Brisbane-based Cahill has put this right, compiling a personal biography of a selftaught artist and poet who refused to play by the narrow rules of New Zealand art. M acDiarmid was born in Taihape in 1922, the loved but unruly younger son of Dr Gordon MacDiarmid and his wife, Mary. At the heart of his “naughtiness”, writes Cahill, was a confused child, struggling with “an overwhelming feeling of being irresistibly drawn to sexuality and sensuality – of being attracted to both men and women”.
At 17, newly enrolled in a BA course at Canterbury College, MacDiarmid fell in with The Group, a dynamic collection of older writers, artists and musicians, including Angus, Evelyn Page, Leo Bensemann, Ngaio Marsh and Lilburn, all working to create a distinctively New Zealand art and cultural form. There were also newly arrived European artists and intellectuals fleeing the spread of Nazism.
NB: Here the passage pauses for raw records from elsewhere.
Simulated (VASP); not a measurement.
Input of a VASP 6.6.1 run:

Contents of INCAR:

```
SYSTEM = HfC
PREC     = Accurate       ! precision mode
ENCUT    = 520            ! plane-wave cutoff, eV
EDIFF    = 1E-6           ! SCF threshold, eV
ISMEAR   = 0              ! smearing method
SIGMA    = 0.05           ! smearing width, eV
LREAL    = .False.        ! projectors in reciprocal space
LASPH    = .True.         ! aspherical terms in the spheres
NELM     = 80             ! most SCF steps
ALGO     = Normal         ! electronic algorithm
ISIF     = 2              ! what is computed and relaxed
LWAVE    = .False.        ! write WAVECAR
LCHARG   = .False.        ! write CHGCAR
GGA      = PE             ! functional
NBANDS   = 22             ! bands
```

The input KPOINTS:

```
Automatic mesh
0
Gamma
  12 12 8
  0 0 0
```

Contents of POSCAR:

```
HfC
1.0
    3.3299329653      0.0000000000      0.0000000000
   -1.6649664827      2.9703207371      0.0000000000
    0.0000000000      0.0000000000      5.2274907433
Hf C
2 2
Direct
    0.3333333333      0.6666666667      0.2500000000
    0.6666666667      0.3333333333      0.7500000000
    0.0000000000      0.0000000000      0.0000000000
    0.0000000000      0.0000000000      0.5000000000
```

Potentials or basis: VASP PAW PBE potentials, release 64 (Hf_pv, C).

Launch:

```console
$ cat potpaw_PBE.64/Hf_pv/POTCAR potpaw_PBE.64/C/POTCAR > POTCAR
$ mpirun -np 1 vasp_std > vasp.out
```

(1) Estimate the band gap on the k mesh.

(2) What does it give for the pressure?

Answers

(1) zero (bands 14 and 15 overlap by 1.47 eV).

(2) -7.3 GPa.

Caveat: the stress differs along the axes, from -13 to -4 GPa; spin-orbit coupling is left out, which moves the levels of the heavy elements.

“He was drawn to them because they were different,” says Cahill. “They had grown up in Venice, Berlin, Paris – places with astonishing histories, where culture was appreciated in the street … in daily life, which it wasn’t in New Zealand.”
It was in Lilburn that he found a shared love for nature, music, literature and art. By mid-1944, writes Cahill, “they were in the throes of a passionate but anguished relationship, the first great love of MacDiarmid’s life”. Lilburn was reluctant to make their relationship public, but it created “great confusion” for MacDiarmid.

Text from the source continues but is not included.